I should also mention the Kickstarter campaign that funded this book. For the most part, I try to rate this separate from a campaign that you can no longer choose to join, but it’s pretty difficult to separate my appreciation for this from the Kickstarter in general. This was the campaign that made me realize how valuable it can be just to join a community with the creator being backed, and I felt like I’d gotten my money’s worth out of the project updates even before the book arrived. I also ended up with a multipronged bookmark designed to hold different places in a branching story and a small “prequel” adventure called Poor Yorick. (The bookmark is cool but impractical to use, and the book has as simple a structure as it’s possible to find in a choose-your-own-adventure, but it certainly is funny.) But some of the bonuses from the Kickstarter did make it into this book. It is huge, with over 700 pages, and color illustrations at each ending provided by a Who’s-Who of webcomic artists. Yes, the two-page spread at each ending (one picture plus a “THE END” page) does eat up many of those 700 pages, but it’s still a lot of story. Usually, I feel compelled to read through every path of a book like this. In this case, I got my fill long before I’d finished it all, and I look forward to coming back from time to time so I can page through to new surprises.

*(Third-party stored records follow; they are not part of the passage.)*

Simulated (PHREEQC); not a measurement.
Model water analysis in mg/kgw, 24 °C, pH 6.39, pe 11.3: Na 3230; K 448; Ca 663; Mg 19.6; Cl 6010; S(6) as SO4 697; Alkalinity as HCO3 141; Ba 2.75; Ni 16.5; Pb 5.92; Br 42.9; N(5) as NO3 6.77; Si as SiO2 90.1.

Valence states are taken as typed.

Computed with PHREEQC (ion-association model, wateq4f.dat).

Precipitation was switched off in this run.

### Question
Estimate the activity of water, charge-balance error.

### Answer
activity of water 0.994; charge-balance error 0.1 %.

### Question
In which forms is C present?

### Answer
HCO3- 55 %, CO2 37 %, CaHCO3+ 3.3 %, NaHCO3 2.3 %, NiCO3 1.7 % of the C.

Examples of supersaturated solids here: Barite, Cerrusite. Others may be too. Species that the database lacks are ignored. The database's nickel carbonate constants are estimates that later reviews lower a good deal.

So is To Be Or Not To Be worth it? Well, first of all, it provides a great reason to read Hamlet in this modern age. You’ll understand a lot more of the jokes that way, and gain an appreciation for why people say you should read the classics in order to get modern references. Beyond that, though, I also recommend this book. Yes, it’s a flawed treatment of a flawed story, and so it only gets halfway to the brilliant deconstruction it teases us with. But it’s a humor book in the “court jester” style, able to speak truths that the intelligentsia often ignore because they’re couched in dumb jokes, and it also provides as much funny Shakespeare gamebook content as you’ll ever want. This is a good deal.

Grade: B

 

Redshirts and the Hugo

Redshirts cover

John Scalzi – Redshirts

Well, yesterday we learned that John Scalzi’s Redshirts has won the Hugo Award for best novel. I’ve read more than twenty books so far this year, and that was definitely the worst one. (In fact, it’s tied for the second-worst book since I started my blog, only beating out an artless ode to fascism.) I knew when I wrote my review that I was going against popular opinion, but it still baffles me how much some people like it. The people I’ve discussed it with generally found it light and amusing, and say they liked it because they also liked Star Trek. Fair enough – those elements were enough to get me through the first 75 pages or so, but even the people who enjoyed it don’t seem to be describing a Hugo-worthy novel.

If you’re curious, I stand by the complaints in my review. Scalzi tries for metatextual jokes about Sci-Fi characters who know they’re surrounded by “bad” science, which is fine. But their own science and logic, used in situations where the “bad” science shouldn’t take effect, are even less sensible! The main point of the story is supposed to be clever reactions to a weird situation, but every reaction is predicated on something that felt wrong. The character development, pacing, and tone are all poor, as are the rushed ending and its awkward “codas” that don’t feel like appropriate follow-ups to the story.

But I don’t mind the Hugo Award too much. I knew Redshirts was likely to win it, so I’d already dealt with that. The thing that really shocked me is that Patrick Nielsen Hayden won a Hugo in the editing category. As far as I know, the award doesn’t specify which book or books factored into the award. But I doubt it’s a coincidence that he won at the same time as one of the books he edited. And while I generally have a lot of respect for him and think he deserves his multiple Hugo wins, I still feel like Redshirts should have disqualified him this particular year. Most of my biggest complaints about the book were logical errors that should have been fixable given the flexible science that the book had available. I feel like a good editor should have been able to catch them. (For example, “If your characters are going to do this thing, cut out the conversation a few scenes earlier in which they decide it’s impossible.”) This book literally made me wonder whether John Scalzi had decided to start working without an editor. For the book and the editor to both win awards both seems wrong.

Let’s hope for better results next year.

Update: I worry that I may have sounded too harsh in my post. So let me clarify.

I am a big fan of Scalzi’s blog. I also think he has done great things for the SF community, both as president of the SFWA and through his personal quests to educate aspiring writers. He’s willing to make personal stands on issues even when they cost him readers. Basically, I’m a huge fan of just about everything BUT his professional writing. Usually, I just shrug my shoulders and accept that it’s not for me. But Redshirts seemed especially bad, enough so that I’m still perplexed by its reception.

Similarly, though I can’t say I pay as much attention to Hayden, I love what his company does and what I see of him as a person when I’m pointed to his blog or Twitter. I’m glad he’s won Hugos before. I just think this year’s Hugo is connected to Redshirts, and I can’t agree with that.

I still suspect this is some sort of Emperor’s New Clothes situation. Like I said at the start of this article, all the people I’ve heard from who liked this book seemed to find it light and enjoyable. No one makes it sound like a Hugo contender. I get the impression that a lot of voters just said “He sells well, he has a big fanbase, and he’s won Hugos before. This book wasn’t bad. I guess he gets another one.”